GeoMesa Kafka Quick Start

This tutorial will show you how to:

  1. Write custom Java code to produce and consume messages in Apache Kafka using GeoMesa.
  2. Query the data and replay the messages in a Kafka topic to achieve an earlier state.
  3. Visualize the changes being made in Kafka with GeoServer.

Background

Apache Kafka is “publish-subscribe messaging rethought as a distributed commit log.”

In the context of GeoMesa, Kafka is a useful tool for working with streams of geospatial data. Interaction with Kafka in GeoMesa occurs with the KafkaDataStore which implements the GeoTools DataStore interface.

Prerequisites

  • basic knowledge of GeoTools, GeoServer, and Kafka,
  • an instance of Kafka 0.8.2.x, 0.9.0.1, or 0.10.0.1 with (an) appropriate Zookeeper instance(s),
  • an instance of GeoServer version 2.9.1 with the GeoMesa Kafka plugin installed,
  • Java JDK 8
  • Apache Maven 3.2.2 or better,
  • a git client

In order to install the GeoMesa Kafka GeoServer plugin, follow the instructions here: Installing GeoMesa Kafka in GeoServer.

Ensure your Kafka and Zookeeper instances are running. You can use Kafka’s quickstart to get Kafka/Zookeeper instances up and running quickly.

There are now three versions of Kafka that are supported with GeoMesa, and there are separate tutorials for each build.

Download and Build the Tutorial

Pick a reasonable directory on your machine, and run:

$ git clone https://github.com/geomesa/geomesa-tutorials.git
$ cd geomesa-tutorials

To build, run

For Kafka 0.8.2.1

$ mvn clean install -pl geomesa-quickstart-kafka/geomesa-quickstart-kafka-08

For Kafka 0.9.0.1

$ mvn clean install -pl geomesa-quickstart-kafka/geomesa-quickstart-kafka-09

For Kafka 0.10.0.1

$ mvn clean install -pl geomesa-quickstart-kafka/geomesa-quickstart-kafka-10

:warning: Note: ensure that the version of Kafka and Zookeeper in
the root ``pom.xml`` match your environment.

Run the Code

On the command-line, run:

For Kafka 0.8.2.1

$ java -cp geomesa-quickstart-kafka/geomesa-quickstart-kafka-08/target/geomesa-quickstart-kafka-08-$VERSION.jar com.example.geomesa.kafka08.KafkaQuickStart \
> -brokers <brokers> -zookeepers <zookeepers>

For Kafka 0.9.0.1

$ java -cp geomesa-quickstart-kafka/geomesa-quickstart-kafka-09/target/geomesa-quickstart-kafka-09-$VERSION.jar com.example.geomesa.kafka09.KafkaQuickStart \
> -brokers <brokers> -zookeepers <zookeepers>

For Kafka 0.10.0.1

$ java -cp geomesa-quickstart-kafka/geomesa-quickstart-kafka-10/target/geomesa-quickstart-kafka-10-$VERSION.jar com.example.geomesa.kafka10.KafkaQuickStart \
> -brokers <brokers> -zookeepers <zookeepers>

where you provide the values for the following arguments:

  • <brokers> your Kafka broker instances, comma separated. For a local install, this would be localhost:9092.
  • <zookeepers> your Zookeeper nodes, comma separated. For a local install, this would be localhost:2181.

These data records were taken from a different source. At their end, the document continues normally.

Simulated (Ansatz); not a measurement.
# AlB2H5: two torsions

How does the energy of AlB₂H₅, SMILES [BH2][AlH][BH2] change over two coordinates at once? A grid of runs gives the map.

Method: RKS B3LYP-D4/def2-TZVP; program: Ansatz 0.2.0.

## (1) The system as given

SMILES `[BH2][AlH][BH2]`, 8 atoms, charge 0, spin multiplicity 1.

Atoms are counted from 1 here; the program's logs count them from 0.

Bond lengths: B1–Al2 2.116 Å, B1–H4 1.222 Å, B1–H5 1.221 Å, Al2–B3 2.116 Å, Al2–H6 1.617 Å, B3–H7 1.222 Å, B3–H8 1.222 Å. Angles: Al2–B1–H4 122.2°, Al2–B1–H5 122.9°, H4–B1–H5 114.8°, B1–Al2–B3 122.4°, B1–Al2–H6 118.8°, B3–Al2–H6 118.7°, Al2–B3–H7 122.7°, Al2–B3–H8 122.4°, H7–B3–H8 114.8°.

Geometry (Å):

The program will create some metadata in Zookeeper and an associated topic in your Kafka instance, and pause execution to let you add the newly created KafkaDataStore to GeoServer. Once GeoServer has been configured, we’ll pick back up with the paused program.

Optional command-line arguments for KafkaQuickStart are:

  • -zkPath <zkpath>: used for specifying the Zookeeper path for storing GeoMesa metadata. Defaults to “/geomesa/ds/kafka” and ordinarily does not need to be changed
  • -automated: omits the pause in execution for configuring GeoServer.

The class may also be run using Maven via the live-test profile.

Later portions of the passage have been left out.